HANOI (Reuters) – Vietnam has arrested a prominent blogger and dissident for “anti-state activities” hours after its government held annual talks on human rights with the United States, sources and international human rights groups said on Wednesday.
Pham Doan Trang, a writer who has published widely on human rights and alleged police brutality, was arrested in Ho Chi Minh City, according to Human Rights Watch, charged with “making, storing, disseminating or propagandising information, materials and products that aim to oppose the State of the Socialist Republic of Vietnam”.

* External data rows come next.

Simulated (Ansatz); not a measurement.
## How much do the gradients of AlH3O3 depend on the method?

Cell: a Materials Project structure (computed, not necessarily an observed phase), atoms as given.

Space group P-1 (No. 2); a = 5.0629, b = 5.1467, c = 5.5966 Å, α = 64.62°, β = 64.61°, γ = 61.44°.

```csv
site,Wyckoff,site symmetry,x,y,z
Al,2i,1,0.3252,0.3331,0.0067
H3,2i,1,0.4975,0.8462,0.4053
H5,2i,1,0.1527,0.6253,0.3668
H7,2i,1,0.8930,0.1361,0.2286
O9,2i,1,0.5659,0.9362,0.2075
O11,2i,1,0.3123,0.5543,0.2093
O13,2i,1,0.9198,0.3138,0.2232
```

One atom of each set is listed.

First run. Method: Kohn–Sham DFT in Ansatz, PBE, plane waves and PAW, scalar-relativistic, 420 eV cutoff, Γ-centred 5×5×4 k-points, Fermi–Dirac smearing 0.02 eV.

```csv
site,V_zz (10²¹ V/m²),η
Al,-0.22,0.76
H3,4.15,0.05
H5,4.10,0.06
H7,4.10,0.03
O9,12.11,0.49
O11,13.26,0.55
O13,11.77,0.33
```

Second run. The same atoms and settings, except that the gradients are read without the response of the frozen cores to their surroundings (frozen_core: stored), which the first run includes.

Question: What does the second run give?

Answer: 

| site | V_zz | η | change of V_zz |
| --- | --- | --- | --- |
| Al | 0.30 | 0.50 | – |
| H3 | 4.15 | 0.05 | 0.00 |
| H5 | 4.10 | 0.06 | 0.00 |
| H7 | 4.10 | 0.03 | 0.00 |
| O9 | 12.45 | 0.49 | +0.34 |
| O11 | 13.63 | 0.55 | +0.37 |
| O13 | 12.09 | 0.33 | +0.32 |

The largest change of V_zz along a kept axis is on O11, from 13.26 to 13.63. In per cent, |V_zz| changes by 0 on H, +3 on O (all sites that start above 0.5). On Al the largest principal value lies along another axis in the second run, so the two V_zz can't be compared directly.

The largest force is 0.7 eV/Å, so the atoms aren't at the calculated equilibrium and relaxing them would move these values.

Despite sweeping economic reform and increasing openness to social change, Vietnam’s ruling Communist Party tolerates little criticism and has stepped up its crackdown on activists ahead of a key party congress in January next year.
Trang’s arrest just before midnight on Tuesday came hours after an annual U.S.-Vietnam human rights dialogue concluded.
The U.S. Embassy in Hanoi could not provide immediate comment on her detention. The arrest was not reported in Vietnam’s state media.
Trang was in 2014 among several activists apprehended by the authorities on their way to a meeting with former U.S. President Barack Obama during his landmark visit to Vietnam.
HRW and Amnesty International condemned Tuesday’s arrest and demanded her immediate release.
A source with direct knowledge said she had been anticipating issues with the authorities just days before she was detained.
Trang had also shared a letter titled “just in case I am imprisoned” dated May 2019, that outlined democratic goals she strived to achieve. She also asked that she be allowed to have her guitar in jail.
“I had a long chat with her on Sunday and she seemed very nervous,” the source, who declined to be named due to the sensitivity of the case, told Reuters.
“When she arrived for our meeting she came carrying her large guitar on her back, explaining she felt they wouldn’t detain her if she was carrying that”.